A set of squares painted black corresponds to how the piece advances, so it is sufficient to count the latter.

For now, let us ignore the computational complexity and focus on solving the problem. It is boiled down to DP (Dynamic Programming) represented by the following pseudocode:

dp={1,0,...,0};
for(i=1;i<=N;i++)
  for(j=i+A[i];j<=N;j+=A[i])
    dp[j]+=dp[i];
print(sum(dp));

When \(A_i\) are large, iteration on \(j\) is not repeated many times, so this approach seems reasonable, but if \(A_i=(1,1,\dots,1)\) for example, it costs \(O(N^2)\) time, so this algorithm is hard to pass.

Instead, let us consider how we can update the DP array fast when \(A_i\) are small.

For \(i<j\), a transition from \(dp[i]\) to \(dp[j]\) occurs if and only if \((j-i)\) is a multiple of \(A_i\) (i.e. the remainder when \(i\) is divided by \(A_i\) equal that of \(j\) by \(A_i\)).

Thus, if we define an array like \(dp2[d][r] = \) { remainder divided by \(d\) is \(r\) }, the problem seems solvable (which is indeed true).

So what does it mean by \(A_i\) are “small” or “large”?
Suppose that \(A_i \le b\) is the boundary of whether \(A_i\) is small or large.

• If you perform the operation for small \(A_i\), the time complexity for that part is \(O(Nb)\).
• If you perform the operation for large \(A_i\), the time complexity for that part is \(O(N \times \frac{N}{b})\).

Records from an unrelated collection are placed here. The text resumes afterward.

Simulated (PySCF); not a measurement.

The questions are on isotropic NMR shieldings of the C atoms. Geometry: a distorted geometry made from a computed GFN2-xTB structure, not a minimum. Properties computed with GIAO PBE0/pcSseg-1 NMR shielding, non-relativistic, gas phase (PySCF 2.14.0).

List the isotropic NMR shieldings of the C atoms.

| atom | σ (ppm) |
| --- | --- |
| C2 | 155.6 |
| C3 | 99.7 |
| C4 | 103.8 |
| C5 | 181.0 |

To minimize \(O(Nb + N \times \frac{N}{b})\), it is optimal to let \(b=\sqrt{N}\) (short proof: inequality of arithmetic and geometric means).
When implementing, one can fix \(b\) to an arbitrary constant around \(\sqrt{N}\). Depending on constant factors, the optimal \(b\) might be far from \(\sqrt{N}\), so it might be good idea to try several in some cases.

The route to the correct implementation is left as an exercise for the readers. We show sample code after the editorial.

The technique of choosing a boundary at \(\sqrt{N}\) or splitting into \(\sqrt{N}\) packets to solve subproblem fast is called square root decomposition.

Sample code (C++):

#include<bits/stdc++.h>

using namespace std;

#define mod 998244353
#define BD 500

int dp[200005]={0};
int dp2[505][505]={0};

int main(){
  int n;
  cin >> n;
  dp[0]=1;
  for(int i=0;i<n;i++){
    int a;
    cin >> a;
    for(int d=1;d<=BD;d++){
      dp[i]+=dp2[d][i%d];
      if(dp[i]>=mod){dp[i]-=mod;}
    }

    if(a<=BD){
      dp2[a][i%a]+=dp[i];
      if(dp2[a][i%a]>=mod){dp2[a][i%a]-=mod;}
    }
    else{
      for(int j=i+a;j<n;j+=a){
        dp[j]+=dp[i];
        if(dp[j]>=mod){dp[j]-=mod;}
      }
    }
  }

  int res=0;
  for(int i=0;i<n;i++){
    res+=dp[i];
    if(res>=mod){res-=mod;}
  }
  cout << res << "\n";
  return 0;
}

Note: we avoid division by \(998244353\) using conditional branches.